Summary:

Metamarkets is open sourcing its in-memory database technology called Druid. The rationale for open sourcing a key piece of its technology platform is both altruistic (better all!) and a savvy recognition that if the startup doesn’t do it, someone else will build it.

Ryan Kim - Staff Writer, GigaOM, Speakers: Michael Driscoll - CTO, Metamarkets, Raj Aggarwal - CEO and Co-Founder, Localytics at Structure:Data 2012

What the world needs now is not “love, sweet love,” but faster ways to analyze large amounts of data without having to tap a database that will slow things down. The solution is increasingly in-memory databases where the data is stored right next to the processor doing the computing.

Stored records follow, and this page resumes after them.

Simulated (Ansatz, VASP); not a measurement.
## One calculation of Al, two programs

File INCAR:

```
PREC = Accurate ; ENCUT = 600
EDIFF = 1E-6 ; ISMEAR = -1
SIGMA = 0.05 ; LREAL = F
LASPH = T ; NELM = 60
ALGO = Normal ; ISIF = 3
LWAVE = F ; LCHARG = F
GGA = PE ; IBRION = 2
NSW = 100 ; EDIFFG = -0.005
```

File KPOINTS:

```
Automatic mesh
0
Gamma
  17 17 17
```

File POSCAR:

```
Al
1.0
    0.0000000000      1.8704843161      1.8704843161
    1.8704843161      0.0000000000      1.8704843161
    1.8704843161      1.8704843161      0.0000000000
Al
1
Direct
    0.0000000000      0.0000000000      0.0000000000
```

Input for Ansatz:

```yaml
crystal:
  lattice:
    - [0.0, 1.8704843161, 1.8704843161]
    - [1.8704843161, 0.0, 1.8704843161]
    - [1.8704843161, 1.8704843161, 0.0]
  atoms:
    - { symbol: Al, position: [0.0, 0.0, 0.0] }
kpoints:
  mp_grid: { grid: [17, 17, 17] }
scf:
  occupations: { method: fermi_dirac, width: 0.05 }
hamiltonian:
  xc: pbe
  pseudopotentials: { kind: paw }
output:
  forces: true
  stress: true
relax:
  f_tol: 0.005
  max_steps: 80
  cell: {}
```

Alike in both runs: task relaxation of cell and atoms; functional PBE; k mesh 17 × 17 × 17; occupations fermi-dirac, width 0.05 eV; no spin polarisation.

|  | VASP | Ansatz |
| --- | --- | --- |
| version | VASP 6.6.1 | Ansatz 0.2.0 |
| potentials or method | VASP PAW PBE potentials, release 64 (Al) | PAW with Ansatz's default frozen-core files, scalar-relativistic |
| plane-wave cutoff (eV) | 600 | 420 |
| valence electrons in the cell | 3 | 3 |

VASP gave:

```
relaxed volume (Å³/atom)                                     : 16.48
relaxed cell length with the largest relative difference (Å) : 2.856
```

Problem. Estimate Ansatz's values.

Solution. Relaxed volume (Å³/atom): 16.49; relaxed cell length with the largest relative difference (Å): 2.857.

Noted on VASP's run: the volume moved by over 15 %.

Many of the current offerings for in-memory databases that can offer lightning-fast analytics are housed in expensive appliances such as SAP’s HANA or Oracle’s TimesTen product. But as of Wednesday, people with can download Druid, an open-source in-memory database offered by Metamarkets (see disclosure) for free.

Metamarkets provides a data analytics service that offers real-time analytics, visualizations and other products. Metamarkets Co-Founder and CEO Mike Driscoll said it made sense to open source Druid, because the world needs an open source in-memory database. He said if Metamarkets didn’t offer Druid,  someone would build a different option and Metamarkets might eventually have to support it. And since Metamarkets wants to deliver a service (or several services), as opposed to the raw technology, open sourcing Druid doesn’t cut into the firm’s ideal customer base.

metamarkets

The rise of in-memory databases has been documented elsewhere as the need for faster analytics and improvements in hardware have goosed both the demand for faster databases and the ability to deliver them as an appliance or as Metamarkets does — on cores running in the cloud. At the moment Metamarkets runs Druid on an 800-core system running on Amazon EC2. Others have done a decent job explaining what Druid seems good for and where the tradeoffs might be.

At a high level the availability of a powerful, real-time analytics capable in-memory database that doesn’t come with licensing fees and can run on the cloud’s commodity hardware, should help tech-savvy startups handle the influx of online data coming at them. Not everyone has giant chunks of data stored someplace ready for a Hadoop batch-process. Some firms catch their data on the fly and want to use it for decions made in real-time. After all, who doesn’t like things fast?

Disclosure: Metamarkets is a portfolio company of True Ventures, which is also an investor in GigaOM. Om Malik is also a venture partner at True.